Colossal stars shaped universe's earliest clusters

An international team of astrophysicists has developed a model explaining how extremely massive stars forged the universe's first star clusters and galaxies. These giants, thousands of times heavier than the Sun, left chemical imprints in ancient globular clusters and may have seeded early black holes. The findings connect star formation with observations from the James Webb Space Telescope.

An international team led by ICREA researcher Mark Gieles from the Institute of Cosmos Sciences of the University of Barcelona (ICCUB) and the Institute of Space Studies of Catalonia (IEEC) has created a new model shedding light on extremely massive stars (EMS) with more than 1,000 times the mass of the Sun. Published in the Monthly Notices of the Royal Astronomical Society, the research demonstrates how these short-lived giants shaped the formation and early development of the universe's oldest star clusters.

Globular clusters (GCs) are tightly packed, spherical collections of hundreds of thousands to millions of stars, found in nearly every galaxy, including the Milky Way. Most are over 10 billion years old, emerging soon after the Big Bang. Stars in these clusters show unusual chemical compositions, with varying levels of helium, nitrogen, oxygen, sodium, magnesium, and aluminum—puzzling variations hinting at processes that altered the original gas.

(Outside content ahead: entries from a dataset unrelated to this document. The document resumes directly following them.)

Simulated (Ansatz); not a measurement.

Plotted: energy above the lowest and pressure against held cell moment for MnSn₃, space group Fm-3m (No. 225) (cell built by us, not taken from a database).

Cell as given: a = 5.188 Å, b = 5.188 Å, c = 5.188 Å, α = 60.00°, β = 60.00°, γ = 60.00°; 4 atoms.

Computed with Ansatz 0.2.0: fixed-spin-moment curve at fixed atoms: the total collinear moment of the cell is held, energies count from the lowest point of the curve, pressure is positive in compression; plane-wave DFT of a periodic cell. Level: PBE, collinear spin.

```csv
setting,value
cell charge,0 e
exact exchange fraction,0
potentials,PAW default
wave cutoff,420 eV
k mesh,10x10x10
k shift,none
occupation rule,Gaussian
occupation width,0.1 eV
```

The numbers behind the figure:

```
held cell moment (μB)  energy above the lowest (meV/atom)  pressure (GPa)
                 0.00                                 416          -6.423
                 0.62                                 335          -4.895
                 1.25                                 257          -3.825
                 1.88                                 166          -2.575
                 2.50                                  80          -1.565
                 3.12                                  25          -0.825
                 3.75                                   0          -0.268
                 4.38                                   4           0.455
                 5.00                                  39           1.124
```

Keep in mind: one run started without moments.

The model expands on the inertial-inflow theory, applied to early universe conditions. In massive star clusters, turbulent gas flows naturally generate EMS ranging from 1,000 to 10,000 solar masses. These stars produce powerful winds filled with high-temperature hydrogen fusion products, mixing with pristine gas to create distinct chemical fingerprints in subsequent stars.

"Our model shows that just a few extremely massive stars can leave a lasting chemical imprint on an entire cluster," explains Mark Gieles (ICREA-ICCUB-IEEC). "It finally links the physics of globular cluster formation with the chemical signatures we observe today."

Researchers Laura Ramírez Galeano and Corinne Charbonnel of the University of Geneva add, "It was already known that nuclear reactions in the centres of extremely massive stars could create the appropriate abundance patterns. We now have a model that provides a natural pathway for forming these stars in massive star clusters."

This process unfolds within one to two million years, before supernova explosions, avoiding contamination by supernova material. The findings extend to nitrogen-rich galaxies observed by the James Webb Space Telescope (JWST), likely containing GCs dominated by EMS from early galaxy evolution.

"Extremely massive stars may have played a key role in the formation of the first galaxies," notes Paolo Padoan (Dartmouth College and ICCUB-IEEC). "Their luminosity and chemical production naturally explain the nitrogen-enriched proto-galaxies that we now observe in the early universe with the JWST."

These stars are thought to collapse into intermediate-mass black holes weighing more than 100 solar masses, potentially detectable via gravitational waves. The study, detailed in Monthly Notices of the Royal Astronomical Society (2025; 544 (1): 483, DOI: 10.1093/mnras/staf1314), offers a unified explanation for star formation, chemical enrichment, and black hole origins in the early universe.